People who used the service, family members and external agencies were highly complimentary about the standard of support provided. The manager involved families and other agencies to ensure people received the support they needed to express their views and make decisions that were in their best interests. Relatives and professionals were very positive about the service people received. The service specialised in supporting adults with behavioural problems who had lived in large institutions for a long period of their life or had several failed placements prior being supported by Partners in Support.

Positive risk taking was driven throughout the organisation, balancing the potential benefits and risks of choosing particular actions over others, in order to support people to live fulfilling lives. In delivering this consistent approach people were supported to try new things and make changes in their lives. The registered manager and staff had an excellent understanding of managing risks and supported people that had previously challenged services to reach their full potential.

An outstanding characteristic for the service was the time spent developing ways to accommodate the changing needs of the people who used the service, using innovative and flexible ways to support people to move forward. The registered provider was seen to constantly adapt and strive to ensure people who used the service were able to achieve their full potential. Over a period of time we have seen people be supported to progress and their support plans and environment adapted and developed to promote their independence.

There was a robust recruitment procedure to help ensure the staff recruited were suitable to work with young and vulnerable people. People who used the service and their relatives were encouraged to participate in the interviewing process for potential employees. This demonstrated the service’s commitment to the culture of inclusion and participation within the service.

The manager ensured that staff had a full understanding of people’s support needs and had the skills and knowledge to meet them. Training records were up to date and staff received regular supervisions and appraisals. There was a well-established management structure in place which ensured that staff at every level received support when they needed it. Staff were clear about their roles and responsibilities and how to provide the best support for people.

People were at the heart of the service, which was organised to suit their individual needs and aspirations. People’s achievements were celebrated and their views were sought and acted on. People were supported by staff that were compassionate and treated them with dignity and respect. Without exception, people who used the service and their relatives we talked too were very complimentary and positive about the staff that supported them.

We saw people had assessments of their needs and care was planned and delivered in a person-centred way. The service had creative ways of ensuring people led fulfilling lives and they were supported to make choices and have control of their lives.
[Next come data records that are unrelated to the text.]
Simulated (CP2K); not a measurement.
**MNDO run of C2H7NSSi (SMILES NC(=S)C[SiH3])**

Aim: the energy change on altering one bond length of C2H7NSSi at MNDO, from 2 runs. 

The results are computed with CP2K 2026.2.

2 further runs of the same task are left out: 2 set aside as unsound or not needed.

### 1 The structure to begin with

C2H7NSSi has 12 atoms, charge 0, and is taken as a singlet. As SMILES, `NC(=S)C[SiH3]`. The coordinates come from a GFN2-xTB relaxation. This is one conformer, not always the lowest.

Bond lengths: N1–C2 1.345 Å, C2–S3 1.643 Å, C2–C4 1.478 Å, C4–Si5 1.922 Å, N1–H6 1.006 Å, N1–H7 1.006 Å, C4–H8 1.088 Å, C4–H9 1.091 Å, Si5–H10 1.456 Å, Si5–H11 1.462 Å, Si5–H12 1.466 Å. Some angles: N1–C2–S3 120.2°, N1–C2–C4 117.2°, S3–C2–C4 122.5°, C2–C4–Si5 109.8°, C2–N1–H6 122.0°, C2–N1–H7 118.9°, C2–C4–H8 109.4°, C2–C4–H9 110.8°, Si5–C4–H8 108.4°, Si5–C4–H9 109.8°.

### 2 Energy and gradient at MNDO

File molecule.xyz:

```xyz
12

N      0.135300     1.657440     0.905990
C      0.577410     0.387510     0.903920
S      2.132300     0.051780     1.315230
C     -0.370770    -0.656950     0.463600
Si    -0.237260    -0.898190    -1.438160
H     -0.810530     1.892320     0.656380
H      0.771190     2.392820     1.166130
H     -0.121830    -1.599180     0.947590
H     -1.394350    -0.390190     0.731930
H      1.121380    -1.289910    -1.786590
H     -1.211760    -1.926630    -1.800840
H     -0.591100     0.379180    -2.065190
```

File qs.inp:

People participated in a range of personal development programmes. Individual programmes were designed to provide both familiar and new experiences for people and the opportunity to develop new skills. People who used the service accessed a range of community facilities and completed activities within the service.

People’s nutritional needs were well met and they had access to a range of professionals in the community for advice, treatment and support. Staff monitored people’s health and wellbeing and responded quickly to any concerns.

Care plans had been developed to provide guidance for staff to support in the positive management of behaviours that may challenge the service and others. This was based on least restrictive best practice guidance to support people’s safety. The guidance supported staff to provide a consistent approach to situations that may be presented, which protected people’s dignity and rights.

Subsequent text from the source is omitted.